The design is intentionally close to DBML's module system documented at https://dbml.dbdiagram.io/syntax/module-system, with strict-superset semantics: every valid DBML document parses correctly under xDBML and DBML constructs mean the same thing in xDBML as in DBML. xDBML extends DBML's design in four ways, all of which are available only when the file declares xdbml: 0.2 (or later):

  • Extended element-type vocabulary covering xDBML-specific constructs (Container, Entity, Collection, Record, Type, Edge, View, DiagramView) in addition to DBML's table, enum, tablepartial, note, schema, tablegroup.
  • Field-level imports, allowing an author to clone a single field declaration from another file as a reusable named shape.
  • Container-scoped imports, allowing imports to live inside the Container body where they belong.
  • Clone blocks, optionally embedding the imported content directly in the importing file so that the file remains parseable even if the referenced file is unavailable.

This phase of v0.2 supports relative-path imports. URL imports are deferred to a later phase.

26.1 Files and projects

Every xDBML file is a complete document and may declare a Project { ... } block describing its standalone view of a schema.

When file B imports from file A, what flows from A to B is the content of A's declarations -- its Containers, Entities, Types, Edges, Views, TablePartials, Enums, Notes, TableGroups, DiagramViews. What does NOT flow is A's Project { ... } declaration. Project declarations are intrinsic to each file; they are never importable.

The same file can be opened standalone (its own Project is the project) or imported by another file (only its non-Project content contributes to the importer's project). A file MAY omit the Project declaration if its sole purpose is to be imported.

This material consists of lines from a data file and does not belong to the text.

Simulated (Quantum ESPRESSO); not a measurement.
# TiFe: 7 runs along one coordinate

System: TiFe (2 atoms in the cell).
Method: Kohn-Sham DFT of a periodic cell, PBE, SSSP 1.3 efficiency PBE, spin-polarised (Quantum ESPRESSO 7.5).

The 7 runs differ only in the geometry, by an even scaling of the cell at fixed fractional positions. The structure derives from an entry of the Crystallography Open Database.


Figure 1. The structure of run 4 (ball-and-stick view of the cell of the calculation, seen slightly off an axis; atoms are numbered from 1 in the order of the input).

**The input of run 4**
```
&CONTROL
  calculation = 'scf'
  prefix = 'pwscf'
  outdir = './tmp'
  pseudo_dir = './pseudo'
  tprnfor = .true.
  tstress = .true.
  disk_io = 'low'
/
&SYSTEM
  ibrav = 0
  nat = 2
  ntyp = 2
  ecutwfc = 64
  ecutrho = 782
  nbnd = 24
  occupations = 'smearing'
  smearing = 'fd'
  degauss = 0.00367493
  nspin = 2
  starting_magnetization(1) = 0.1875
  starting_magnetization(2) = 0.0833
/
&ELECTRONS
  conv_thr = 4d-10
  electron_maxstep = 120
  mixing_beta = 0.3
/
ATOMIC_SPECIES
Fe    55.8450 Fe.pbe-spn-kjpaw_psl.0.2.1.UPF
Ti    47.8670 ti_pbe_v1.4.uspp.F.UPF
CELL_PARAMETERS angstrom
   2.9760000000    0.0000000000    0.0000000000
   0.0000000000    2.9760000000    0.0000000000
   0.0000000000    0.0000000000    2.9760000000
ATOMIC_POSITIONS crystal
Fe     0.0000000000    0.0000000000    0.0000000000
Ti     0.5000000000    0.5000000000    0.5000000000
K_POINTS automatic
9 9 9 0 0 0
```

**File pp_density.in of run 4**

26.2 Import in full vs selective import

Two import modes are supported.

Import in full:

xdbml
reuse * from './path-to-file'

Brings every top-level declaration from the source file into the importing file's scope (except for the source's Project block). Cannot be combined with aliasing -- if you need to rename, use the selective form.

Selective import:

xdbml
reuse {
  type name
  type name as alias
  ...
} from './path-to-file'

Brings only the listed declarations. Each item may carry an optional as alias to rename the import in the current file's namespace.

Multi-line and single-line comma-separated forms are both supported:

xdbml
reuse { entity products, entity categories, type Email } from './library'

A single directive may import multiple declarations from the same source file. When combined with a clone block (§26.6), the clone block contains all the imported declarations matched by name and element type.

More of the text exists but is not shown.